Extract vowels and consonants using Ruby Regex

Hello,

I am trying to build a regex to extract vowels and consonants from a
string. So far, I am able to extract the basic a-e-i-o-u sequence
using the following extension to the String class:

class String
  def vowels
    scan(/[aeiou]/i)
  end
  def consonants
    scan(/[^aeiou]/i)
  end
end

examples:

"Mary had a little lamb".vowels

=> aaaiea

"Mary had a little lamb".consonants

=> mryhdlttllmb

However, the regex does not accommodate the conditional treatment of
'y' as a vowel *if there is no other vowel before or after it.* If
properly implemented, the previous examples would return: ayaaiea
(vowels) and mrhdlttllmb (consonants).

According to this post (http://www.perlmonks.org/?node_id=592867),
this could be accommodated in Perl using "zero-width negative-look-
behind" and "zero-width negative-look-ahead" assertions as follows:

my @vowels = ( /[aeiou]|(?<![aeiou])y(?![aeiou])/gi );

Where, the "(?<!...)" is a "zero-width negative-look-behind assertion"
and the "(?!...)" is a "zero-width negative-look-ahead assertion".

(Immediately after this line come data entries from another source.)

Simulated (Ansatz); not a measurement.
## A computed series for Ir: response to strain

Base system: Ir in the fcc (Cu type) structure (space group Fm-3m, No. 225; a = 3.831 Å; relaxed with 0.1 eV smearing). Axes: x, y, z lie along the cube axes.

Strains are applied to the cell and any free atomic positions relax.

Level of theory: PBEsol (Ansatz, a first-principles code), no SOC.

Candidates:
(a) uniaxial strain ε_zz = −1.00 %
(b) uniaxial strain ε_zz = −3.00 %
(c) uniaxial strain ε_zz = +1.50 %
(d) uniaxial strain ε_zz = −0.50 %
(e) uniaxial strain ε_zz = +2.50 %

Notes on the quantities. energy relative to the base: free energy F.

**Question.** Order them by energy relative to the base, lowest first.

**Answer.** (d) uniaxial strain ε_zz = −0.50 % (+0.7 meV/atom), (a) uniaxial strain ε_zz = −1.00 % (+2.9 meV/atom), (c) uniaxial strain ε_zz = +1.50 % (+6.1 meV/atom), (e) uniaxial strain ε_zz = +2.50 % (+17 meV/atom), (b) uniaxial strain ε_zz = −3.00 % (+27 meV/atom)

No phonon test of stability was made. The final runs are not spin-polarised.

I have since discovered that Ruby 1.8 lacks regex look-behind
assertion so one can't simply translate this code fragment to Ruby
regex syntax.

So, the question is: how can I accomplish the end result in Ruby (a-e-
i-o-u + the conditional treatment of 'y' as a vowel *if there is no
other vowel before or after it.*) ? Any thoughts are appreciated.

Dondi.

Install the oniguruma gem.

   gem install oniguruma

It requires the C lib (installable from ports), but is installed by
default with Ruby 1.9. It handles lookbehind.

--Jeremy

Thanks for the heads-up on the gem Jeremy. I was neither bold enough
to attempt a custom Ruby build nor to jump to Ruby 1.9 just yet, so
this is a perfect alternative.

I installed the gem and the C lib, and placed 'require oniguruma' in
application.rb, but I am receiving a 'MissingSourceFile (no such file
to load -- oniguruma)' error during application load. Here's an
excerpt from the Rails console:

Machine:appdir User$ script/server
=> Booting Mongrel (use 'script/server webrick' to force WEBrick)
=> Rails application starting on http://0.0.0.0:3000
=> Call with -d to detach
=> Ctrl-C to shutdown server
** Starting Mongrel listening at 0.0.0.0:3000
** Starting Rails with development environment...
** Rails loaded.
** Loading any Rails specific GemPlugins
** Signals ready. TERM => stop. USR2 => restart. INT => stop (no
restart).
** Rails signals registered. HUP => reload (without restart). It
might not work well.
** Mongrel available at 0.0.0.0:3000
** Use CTRL-C to stop.

Processing Base#index (for 127.0.0.1 at 2008-02-03 19:47:42) [GET]
  Session ID:
BAh7CToMY3NyZl9pZCIlNGNmMzg5M2Y2MmMyYzNjOTg0ZmJlZTYxZjZiOGQz
%0AMzgiCmZsYXNoSUM6J0FjdGlvbkNvbnRyb2xsZXI6OkZsYXNoOjpGbGFzaEhh
%0Ac2h7AAY6CkB1c2VkewA6DnJldHVybl90bzA6DHVzZXJfaWRpGQ%3D%3D--
c69ffa8adf4a50532ab06c5abc6205c90235ca54
  Parameters: {}

MissingSourceFile (no such file to load -- oniguruma):
    /usr/local/lib/ruby/site_ruby/1.8/rubygems/custom_require.rb:27:in
`gem_original_require'
    /usr/local/lib/ruby/site_ruby/1.8/rubygems/custom_require.rb:27:in
`require'
    /usr/local/lib/ruby/gems/1.8/gems/activesupport-2.0.2/lib/
active_support/dependencies.rb:496:in `require'
    /usr/local/lib/ruby/gems/1.8/gems/activesupport-2.0.2/lib/
active_support/dependencies.rb:342:in `new_constants_in'
    /usr/local/lib/ruby/gems/1.8/gems/activesupport-2.0.2/lib/
active_support/dependencies.rb:496:in `require'
    /app/controllers/application.rb:9

Line 9 of application.rb contains "require 'oniguruma'."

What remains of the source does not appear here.